Emma Sansom

Confederate Heroine from Alabama

Emma Sansom points the way for General Nathan Bedford ForrestEmma Sansom was living on her family’s farm near Gadsden, Alabama in the spring of 1863. the Sansom household consisted of Emma’s widowed mother, sister Jennie, 24, brother Rufus, 22, recuperating from wounds he had received in battle, and Emma, 15. She was described as an attractive young girl, with blue eyes and auburn hair.

Image: To the Lost Ford
By John Paul Strain
Emma Sansom and General Forrest

In April 1863, Confederate General Nathan Bedford Forrest and his cavalrymen entered northern Alabama to pursue Union General Abel Streight, who was on a raid to destroy the Confederate railroad near Chattanooga, the only source of supply and communications to General Braxton Bragg’s army in middle Tennessee.

On April 30, General Forrest caught up with the Yankees and attacked their rear guard of the Federal column, completely surprising the soldiers in blue. But before Forrest could mount a counterattack, Streight’s forces had remounted and were on the run. So began a running gun battle that would go on for 4 days, 4 nights and cover 199 miles.

After two days and nights of fighting and fleeing, Streight and his men arrived at the Sansom farmhouse just outside of Gadsden, Alabama on the morning of May 2, 1863. Soldiers dismounted and crowded around the well in the Sansom yard. They asked the women if they had any menfolk in the army, The women said they had 6, all gone to fight the Yankees. The soldiers searched the farmhouse for guns and saddles, and took Rufus prisoner.

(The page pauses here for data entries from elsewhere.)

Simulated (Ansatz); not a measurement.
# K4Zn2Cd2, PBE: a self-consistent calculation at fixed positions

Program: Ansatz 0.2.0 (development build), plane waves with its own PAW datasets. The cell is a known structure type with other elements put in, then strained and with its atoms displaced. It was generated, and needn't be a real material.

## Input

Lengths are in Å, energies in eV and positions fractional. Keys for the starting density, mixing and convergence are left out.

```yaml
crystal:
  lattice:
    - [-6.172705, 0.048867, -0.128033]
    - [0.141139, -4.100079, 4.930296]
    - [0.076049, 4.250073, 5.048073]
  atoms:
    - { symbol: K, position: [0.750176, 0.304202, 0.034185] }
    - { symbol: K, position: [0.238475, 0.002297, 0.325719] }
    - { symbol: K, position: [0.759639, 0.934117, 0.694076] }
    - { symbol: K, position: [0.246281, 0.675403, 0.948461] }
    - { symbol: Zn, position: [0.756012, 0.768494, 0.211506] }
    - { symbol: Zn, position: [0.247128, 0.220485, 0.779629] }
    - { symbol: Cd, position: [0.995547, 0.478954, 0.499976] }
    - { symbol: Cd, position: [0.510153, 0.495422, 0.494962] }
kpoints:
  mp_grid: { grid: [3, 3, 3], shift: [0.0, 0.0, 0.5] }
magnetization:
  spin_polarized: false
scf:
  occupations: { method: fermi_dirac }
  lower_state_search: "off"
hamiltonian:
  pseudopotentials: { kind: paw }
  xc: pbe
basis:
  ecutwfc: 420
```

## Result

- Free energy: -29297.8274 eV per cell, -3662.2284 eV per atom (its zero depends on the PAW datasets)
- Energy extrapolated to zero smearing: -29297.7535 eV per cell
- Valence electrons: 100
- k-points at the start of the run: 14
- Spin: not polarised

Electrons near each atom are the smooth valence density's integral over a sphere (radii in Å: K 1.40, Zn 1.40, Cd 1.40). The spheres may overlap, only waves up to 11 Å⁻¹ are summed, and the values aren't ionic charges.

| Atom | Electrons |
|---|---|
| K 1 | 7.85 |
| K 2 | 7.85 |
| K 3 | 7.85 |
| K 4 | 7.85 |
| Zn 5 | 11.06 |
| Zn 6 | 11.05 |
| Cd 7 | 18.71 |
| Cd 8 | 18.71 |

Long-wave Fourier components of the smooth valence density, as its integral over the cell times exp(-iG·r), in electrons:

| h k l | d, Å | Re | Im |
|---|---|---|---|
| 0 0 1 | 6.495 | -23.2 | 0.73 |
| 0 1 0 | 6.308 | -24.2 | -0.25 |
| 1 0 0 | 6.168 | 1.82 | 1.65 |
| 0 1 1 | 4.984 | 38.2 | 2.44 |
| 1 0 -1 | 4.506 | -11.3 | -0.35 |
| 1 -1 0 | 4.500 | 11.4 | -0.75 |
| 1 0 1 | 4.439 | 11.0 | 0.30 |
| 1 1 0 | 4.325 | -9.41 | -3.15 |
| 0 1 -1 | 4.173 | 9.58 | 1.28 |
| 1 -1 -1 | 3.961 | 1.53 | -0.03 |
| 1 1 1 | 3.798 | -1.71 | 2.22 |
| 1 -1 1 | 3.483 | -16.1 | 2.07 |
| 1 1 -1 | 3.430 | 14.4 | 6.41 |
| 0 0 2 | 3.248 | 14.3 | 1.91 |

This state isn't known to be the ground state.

After the soldiers had crossed Black Creek adjacent to the Sansom farm, Streight decided to destroy the bridge, hoping to hold off Forrest’s pursuit for a few hours and allow his weary men to rest. As the Sansom women watched, the Yankees set fire to the bridge, and the flames soon soared high into the air. Streight and his force set off again, heading for the safety of Rome, Georgia.

The women were still standing on the front porch, grieving for Rufus, when General Forrest arrived a short while later. Forrest asked them if there was another bridge nearby, but the closest one was at Gadsden, two miles away. Then Emma said that she knew of a place where she had seen cows cross, and she thought his men might be able to cross there.

Forrest asked Emma to get on his horse behind him and show him the way. Mrs. Sansom objected, but allowed it when the general assured her that he would bring the girl back safely. Emma led Forrest along a branch of the creek that emptied just above the lost ford and pointed out the crossing. After delivering Emma back to her mother, Forrest and his men crossed the creek, and the chase was on again.

The following day, General Forrest caught up with Streight, and tricked him into believing the Confederate force was much larger than it actually was. The Rebels surrounded Streight and his entire command, and the exhausted Union general reluctantly surrendered. However, he soon learned that his 1466 men had been captured by only 322 Confederates.

General Forrest always credited this victory to Emma Sansom. The time she saved him by directing him to the alternate crossing allowed him to continue to pursue Streight, and save the railroad so vital to the Confederacy. Emma became a heroine, especially considering that she could have been arrested by the Union Army for openly aiding the Rebels.

At its meeting in November 1863, the Alabama General Assembly donated a section of public lands and a gold medal in consideration of Emma Samson’s public service. The preamble of the resolutions declares that:

A nation’s history is not complete which does not record the names and deeds of its heroines with those of its heroes, and revolutions sometimes throw the two in such close proximity that the history of the manly bearing of the one is imperfect unless coupled with the more delicate, yet no less brilliant, achievement of the other, and such must ever be the history of the most gallant and successful victory of the intrepid Forrest, unless embellished with the name and heroic acts of Emma Sansom.

Emma married Christopher Johnson on October 29, 1864, and moved to Texas in 1867 or 1868. She died in August 1900 in Upshur County Texas, leaving 5 boys and 2 girls.

In 1907, a monument was constructed in Gadsden in Emma’s honor. On its pedestal, in Italian marble, stands a full-sized statue of Emma, with her arm outstretched to show General Forrest the way to the ford on Black Creek.

A new school built there in 1929 was named Emma Sansom High School. Though she had moved away all those years ago, the people of Gadsden never forgot her important contribution to the Lost Cause.